I’ve never enjoyed my visits to the dentist.
Yeah, who does? Sharp pieces of metal probe the teeth; firm filaments of floss massage the gums. Then, there’s the sturm und drang of the tooth polisher as it whirls from molar to incisor, removing tartar, assorted fungi and maybe a lost M&M or two.
Of course, these visits are smart, important and necessary. My teeth are a reasonably healthy 53 years old now, and I owe much of their longevity to Dr. Marshall Price and his staff on Route 146 in Guilderland. Thanks to doctor and hygienists, I’m always going to have ultra-bright meat snatchers. Those three damn witches who pestered “Macbeth” might have had five good teeth among them. I’ve got a shiny 32 — 36, if you count four impacted wisdom teeth I’m saving for a rainy day. Everyone should carry spares.

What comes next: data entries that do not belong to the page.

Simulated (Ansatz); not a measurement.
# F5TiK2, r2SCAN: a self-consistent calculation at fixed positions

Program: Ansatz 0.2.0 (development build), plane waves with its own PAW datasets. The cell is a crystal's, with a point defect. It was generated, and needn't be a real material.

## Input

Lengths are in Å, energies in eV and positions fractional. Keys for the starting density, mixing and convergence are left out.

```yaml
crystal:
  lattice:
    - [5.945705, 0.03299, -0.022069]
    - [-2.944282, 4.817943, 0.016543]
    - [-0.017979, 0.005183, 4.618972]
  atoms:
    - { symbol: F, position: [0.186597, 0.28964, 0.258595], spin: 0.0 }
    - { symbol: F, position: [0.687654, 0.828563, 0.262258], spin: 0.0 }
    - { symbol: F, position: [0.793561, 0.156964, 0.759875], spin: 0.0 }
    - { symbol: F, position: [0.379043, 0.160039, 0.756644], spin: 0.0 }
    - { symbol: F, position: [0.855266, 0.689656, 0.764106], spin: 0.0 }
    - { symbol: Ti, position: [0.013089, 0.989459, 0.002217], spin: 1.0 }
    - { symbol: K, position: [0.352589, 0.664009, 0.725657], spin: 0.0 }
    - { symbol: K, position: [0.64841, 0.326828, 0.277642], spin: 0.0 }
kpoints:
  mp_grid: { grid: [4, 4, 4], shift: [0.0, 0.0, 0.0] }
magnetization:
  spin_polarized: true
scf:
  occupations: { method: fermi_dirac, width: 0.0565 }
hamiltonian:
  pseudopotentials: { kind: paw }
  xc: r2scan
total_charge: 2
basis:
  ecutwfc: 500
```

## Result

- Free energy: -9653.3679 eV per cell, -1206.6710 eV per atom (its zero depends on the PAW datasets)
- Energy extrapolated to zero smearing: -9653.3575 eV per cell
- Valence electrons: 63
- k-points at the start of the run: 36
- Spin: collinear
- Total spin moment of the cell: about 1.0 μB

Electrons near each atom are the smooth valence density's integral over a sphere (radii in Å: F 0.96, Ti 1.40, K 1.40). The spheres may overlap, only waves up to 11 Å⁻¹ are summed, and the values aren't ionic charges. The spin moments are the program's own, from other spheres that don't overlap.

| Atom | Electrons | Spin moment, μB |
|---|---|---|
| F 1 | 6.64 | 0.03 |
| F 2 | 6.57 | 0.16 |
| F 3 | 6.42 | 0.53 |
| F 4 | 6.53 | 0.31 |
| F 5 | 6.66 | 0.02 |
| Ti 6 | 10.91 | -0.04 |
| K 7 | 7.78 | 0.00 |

I’m cursed in other ways: The Price staff says I’m still grinding my teeth at night. I never know it, never feel it, but there’s extra wear-and-tear in places where there shouldn’t be. I have a custom-made plastic shield for my lower teeth, but it always seems to go walking after midnight. Last time, I found it in the mattress frame. It might be in a sneaker under the bed this month.
Anyway, this grinding had something to do with my latest woe. Last month, Dr. Price noticed one of my fillings — in an upper tooth, right side — needed repair. Dr. Price would have to fire up the drill.
A few years ago, I would have dreaded the 30 minutes or so in the reclining, padded chair. First, the prick of a needle and Novocaine into the gums. Second the plastic “tent” — it sure feels like a tent — that hygienists install in the mouth to isolate the work area. And third — the part I really like — the high-pitched whine of the dental tool as it removes tooth damage and paves — yes, the perfect word — the way for a new composite replacement.
Man, that drill — there is no sound like it in science or nature. If the science-fiction boys ever decide to do a movie with mosquitoes the size of basketballs, I guess they’d sound something like that drill. And once the drill has found its mark, and jackhammers out bad tooth or old fillings ... well, those pleasant sounds used to bounce all over my head.
No longer. Whenever dental fireworks are planned now, I take consultants with me. Keith Emerson has made the trip. So has Chrissie Hynde. On Tuesday, it was John Kay.
They’re musicians — musicians associated with loud, rock’n’roll music. I’ve learned that earfuls of “Karn Evil 9,” the long and pretentious keyboard and percussion piece blared and blasted by Emerson, Lake & Palmer during the early 1970s, is the perfect antidote for any drill work. A CD goes into my portable player, earplugs go into the ear and I receive a loud audio welcome back to the show that never ends.
I know the drill is there, but the sounds of demolition can’t compete with Emerson’s Hammond organ. Seems like the louder the music is, the quicker the procedure goes. And if you are following the lyrics or the beat, you’re not thinking too much about the sound and fury below the ears.
It’s just got to be fast. If I was listening to Three Dog Night’s slow-and-dreamy “Easy to be Hard,” James Taylor’s “You’ve Got a Friend, or anything by Air Supply, I’m sure I’d be holding the arm rests of Dr. Price’s chair in death grips, my face an anguished mask of discontent.
But then again, I guess that would be pretty much my reaction anywhere, as far as Air Supply goes.
That’s why I like Chrissie Hynde’s work with the Pretenders — straight and loud on tunes like “Precious” and “Middle of the Road” I’ve drafted Jethro Tull and parts of the “Aqualung” album to scare off my dental demons; I’ve also put Chicago (horns are as good as the Hammond), Cream, Yes, and XTC on the job.
On Tuesday, it was John Kay and the 1960s crew of Steppenwolf. And Dr. Price said that because this was a replacement filling, and not a lot of drilling would be required, I might skip the Novocaine. It was a great move — I got through “Born to be Wild,” “Rock Me” and “Move Over.” I was halfway through “Magic Carpet Ride” when Dr. Price nudged me and said the concert could end. The tooth was back on-line, and the right side of my face was comfortably un-numb.
I know there are louder, more raucous bands I can take to the dentist. I’m holding Black Sabbath in reserve, just in case I ever need a root canal.
I’m just hoping I never need a hearing doctor.